China’s CNOOC to acquire Canadian oil sands producer OPTI for $2.1B
20 July 2011
CNOOC Luxembourg S.a r.l, an indirect wholly-owned subsidiary of CNOOC, will acquire oil sands producer OPTI Canada Inc for approximately US$2.1 billion, which includes aggregate cash consideration of US$1.25 billion payable to the holders of the OPTI shares (US$34 million) and the Second Lien Noteholders (US$1.216 billion).
The principal asset of OPTI consists of a 35% working interest in the Long Lake and three other oil sands project areas located in the Athabasca region of northeastern Alberta. Long Lake project includes steam assisted gravity drainage (SAGD) Operation and an upgrader.

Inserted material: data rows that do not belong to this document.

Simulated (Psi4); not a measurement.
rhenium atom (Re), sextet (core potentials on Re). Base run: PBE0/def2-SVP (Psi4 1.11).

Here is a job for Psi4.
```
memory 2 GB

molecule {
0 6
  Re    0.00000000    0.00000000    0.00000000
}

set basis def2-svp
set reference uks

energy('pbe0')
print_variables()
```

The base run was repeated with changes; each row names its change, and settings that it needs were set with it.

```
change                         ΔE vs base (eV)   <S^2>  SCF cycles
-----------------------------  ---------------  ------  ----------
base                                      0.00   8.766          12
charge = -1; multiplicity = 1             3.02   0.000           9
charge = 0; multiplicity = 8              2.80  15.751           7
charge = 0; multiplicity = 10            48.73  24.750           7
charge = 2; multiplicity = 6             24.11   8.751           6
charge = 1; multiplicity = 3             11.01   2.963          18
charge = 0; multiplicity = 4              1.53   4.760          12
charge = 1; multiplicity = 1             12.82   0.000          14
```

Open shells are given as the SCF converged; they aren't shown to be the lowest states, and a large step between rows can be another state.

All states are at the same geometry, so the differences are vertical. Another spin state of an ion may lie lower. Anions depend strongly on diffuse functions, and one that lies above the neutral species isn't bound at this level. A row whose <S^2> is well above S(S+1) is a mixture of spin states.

Nexen holds the remaining 65% and is the sole operator. The Long Lake SAGD Operation is expected to have through-put rates of approximately 72,000 barrels per day of bitumen at full production. It is anticipated that the Long Lake Upgrader will ultimately produce approximately 58,500 barrels per day of products, primarily Premium Sweet Crude (PSC).
As disclosed in OPTI’s disclosure documents filed with securities regulatory authorities in Canada, OPTI’s working interest share, before royalties, of raw bitumen reserves and resources on its oil sands leases is estimated to be 195 million barrels of proved reserves, 534 million barrels of probable reserves, 1,100 million barrels of contingent resources and 335 million barrels of prospective resources. These reserves and resources are estimated to be sufficient to support approximately 430,000 barrels per day (150,000 barrels per day net to OPTI) of bitumen production.
CNOOC is China’s largest producer of offshore crude oil and natural gas and one of the largest independent oil and gas exploration and production companies in the world. The Group mainly engages in exploration, development, production and sales of oil and natural gas. The Group has four major producing areas in offshore China: Bohai Bay, Western South China Sea, Eastern South China Sea and East China Sea. Overseas, the Group has oil and gas assets in Indonesia, Australia, Nigeria, Argentina, the US and some other countries.
As of 31 December 2010, the Group owned net proved reserves of approximately 2.99 billion BOE, and its average daily net production was 900,702 BOE.
Due to a change in control of OPTI as a result of the transaction, OPTI will be required to offer to repay the holders of its outstanding First Lien Notes (US$825 million in principal amount) pursuant to the indentures governing the First Lien Notes. The transaction will be effected by way of a plan of arrangement through concurrent proceedings under the Companies’ Creditors Arrangement Act (Canada) and the Canada Business Corporations Act.
The proposed transaction must be approved by the Second Lien Noteholders at a special meeting that is expected to be held in September, 2011. Noteholders representing approximately 55.2% of the principal amount of the Second Lien Notes have executed support agreements pursuant to which, among other things, they have agreed to vote in favor of the transaction.
The proposed transaction is also subject to certain terms and conditions, including, among other things, applicable government and regulatory approvals by the relevant authorities in Canada and the People’s Republic of China, and Canadian court approval. The transaction is expected to be completed in the fourth quarter of 2011. Upon completion of the transaction, OPTI will become an indirect wholly-owned subsidiary of CNOOC, and all of the Second Lien Notes will be transferred or assigned, directly or indirectly, to a subsidiary of the Company. All existing options, warrants and other rights to purchase OPTI shares will be cancelled.
CNOOC’s financial advisors are BMO Capital Markets and CIBC World Markets; legal advisor is Gowling Lafleur Henderson LLP.
A new Alberta-BC Coast high capacity (1+ M/barrel/day) trans-mountain pipeline (and a new deep sea port) will be required soon to ship all this oil to China for the next century or so.
Chinese firms already have or will soon have enough mining and production rights.
We used 15,000 Chinese workers to built the first trans mountain railroad about 100 years ago. Will this be repeated to build the oil and NG trans mountain pipelines and new sea port?
Posted by: HarveyD | 20 July 2011 at 07:39 AM
China converts dollar-denominated bonds to hard assets. Quelle surprise.